Bitcoin Forum
February 27, 2024, 08:10:07 AM
 News: Latest Bitcoin Core release: 26.0 [Torrent]
 Home Help Search Login Register More
 Pages: [1]
 Author Topic: Modulo Bias  (Read 242 times) This is a self-moderated topic. If you do not want to be moderated by the person who started this topic, create a new topic.
nullius (OP)
Copper Member
Hero Member

Offline

Activity: 630
Merit: 2610

If you don’t do PGP, you don’t do crypto!

 February 15, 2018, 07:11:56 PMMerited by hatshepsut93 (5), achow101 (3), ABCbits (2), DannyHamilton (1), johhnyUA (1), Taras (1), TechPriest (1)

A few weeks ago, I promised this explanation to hatshepsut93; and I half-wrote it at the time.  I am making this its own topic, because that’s not the first time here I’ve seen people either ask about this, or make this mistake without even realizing it.  For those in a hurry, a code snippet is below.

Roll a six-sided die with output d between 1 and 6, inclusive.  Convert the results d to a 2-bit number b, using the equation b = (d - 1) % 4, where “%” denotes “modulo”.

Here is how all potential inputs map to all potential outputs:

Code:
Input d: 1 2 3 4
5 6

Output b: 0 1 2 3

As you can see, the output numbers 2 and 3 each have one way of being chosen; whereas the numbers 0 and 1 each have two ways of being chosen.  That is to say, 0 and 1 are twice as likely as 2 and 3.

This is “modulo bias”; and it must be avoided anytime you need to pick a uniformly distributed output number from a range which mismatches the range of inputs.

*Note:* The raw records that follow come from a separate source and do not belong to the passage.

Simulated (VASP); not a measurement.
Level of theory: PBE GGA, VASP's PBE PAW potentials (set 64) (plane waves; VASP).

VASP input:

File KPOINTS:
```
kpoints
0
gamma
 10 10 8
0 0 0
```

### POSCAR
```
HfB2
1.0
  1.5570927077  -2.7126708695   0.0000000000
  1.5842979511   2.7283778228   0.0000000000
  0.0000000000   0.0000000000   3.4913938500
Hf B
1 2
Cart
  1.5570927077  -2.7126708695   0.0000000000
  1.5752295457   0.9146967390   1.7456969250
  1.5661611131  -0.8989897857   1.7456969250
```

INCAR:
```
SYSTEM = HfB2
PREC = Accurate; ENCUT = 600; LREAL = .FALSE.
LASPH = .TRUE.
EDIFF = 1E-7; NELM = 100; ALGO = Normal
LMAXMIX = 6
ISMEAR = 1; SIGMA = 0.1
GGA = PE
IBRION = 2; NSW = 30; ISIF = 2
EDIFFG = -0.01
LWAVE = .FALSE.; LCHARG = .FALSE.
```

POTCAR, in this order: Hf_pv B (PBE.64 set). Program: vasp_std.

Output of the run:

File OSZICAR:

Now, consider the common use case of generating a random alphanumeric password.  Picking a password alphabet in ASCII order in the 62-character range of [0-9A-Za-z] using a random_octet % 62 (0x3e), we obtain:

Code:
'0' '1' '2' '3' '4' '5' '6' '7' '8' '9' 'A' 'B' 'C' ... 'x' 'y' 'z'
-------------------------------------------------------------------
00  01  01  03  04  05  06  07  08  09  0a  0b  0c  ... 3b  3c  3d  % 0x3e
3e  3f  40  41  42  43  44  45  46  47  48  49  4a  ... 79  7a  7b  % 0x3e
7c  7d  7e  7f  80  81  82  83  84  85  86  87  88  ... b7  b8  b9  % 0x3e
ba  bb  bc  bd  be  bf  c0  c1  c2  c3  c4  c5  c6  ... f5  f6  f7  % 0x3e
f8  f9  fa  fb  fc  fd  fe  ff  [!!! OOPS !!!]

Observe that the eight characters [0-7] can be picked 5 different ways, whereas the others [8-9A-Za-z] can only be picked 4 different ways!  As a result, each character in [0-7] will be picked 5/256 = 1.953125% of the time, whereas each of the others will be picked only 4/256 = 1.5625% of the time.  (The decimals given are exact.)  Although that doesn’t look like much, it is a relative difference of 8 characters being a whopping 25% more likely than the other 54 characters.  You do not want a password with those properties!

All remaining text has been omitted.